One possible way to abstract out some of the more intricate dependencies might be nested FSMs - ie in every state in which a task must wait for several conditions (either AND or OR), you enter a sub FSM in which the respective wait can be implemented platform- or implementation specific (eg in mixed AND or OR scenarios, you could do subsequent timeouting waits on all conditions and then evaluate all notification states at the end of the sub fsm). That kind of thing has helped me in the past to make seemingly complex issues easier.

@rtel Thanks, spotted it! What do you mean by deterministic? As far as I can see, the RTOS library is programmed rather functionally and that’s also what I’m planning to do, with the exception of global mutex/state variables (I don’t want to need to initialize mutexes and event groups).

Do you by any chance have an RTOS architecture diagramm that I can consider to help me in the process of designing?
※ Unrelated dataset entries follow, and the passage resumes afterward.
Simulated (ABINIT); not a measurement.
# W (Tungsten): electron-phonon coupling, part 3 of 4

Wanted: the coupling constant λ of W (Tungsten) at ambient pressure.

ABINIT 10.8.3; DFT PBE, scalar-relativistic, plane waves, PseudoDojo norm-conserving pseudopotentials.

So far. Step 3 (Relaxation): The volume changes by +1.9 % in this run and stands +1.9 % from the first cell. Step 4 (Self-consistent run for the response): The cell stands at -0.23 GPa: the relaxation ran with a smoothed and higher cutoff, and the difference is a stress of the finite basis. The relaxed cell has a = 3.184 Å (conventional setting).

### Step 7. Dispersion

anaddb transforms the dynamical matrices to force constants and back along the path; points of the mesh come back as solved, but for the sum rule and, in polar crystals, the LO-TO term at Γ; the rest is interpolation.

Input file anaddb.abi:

@RAc I also thought about timeouting waits but that would take a way from the responsiveness of the whole thing - even if its marginal in the big picture. It just doesn’t strike me as the optimal solution and it also adds more movable parts. You have to be very careful about how this thing is taped together.
I’m a C++ programmer so I was thinking of using RAII (like scope_guard), operator overloading and other features that C can’t offer but which make the job far easier, more intuitive and safer. Because we plan to add even more modules and the foundation needs to be as easy and robust as possible in my opinion.

Agreed, but as long as there is no “native” superior implementation equivalent of WFMO(…,ANY,…) that serves your needs*, I don’t see a better solution. My point is that by encapsulating the “cumulative wait FSM state” via a sub FSM, you are free in implementing that sub FSM whichever way you want, for example first provide an inferior sub FSM which can later be replaced by a better implementation. Of course that could also be accomplished by functional abstraction (even would amount to the same if there was a suffiecient implementation), but a sub FSM would be more flexible in that you can traverse different control paths via different waits more naturally, but of course that is only my gut feeling.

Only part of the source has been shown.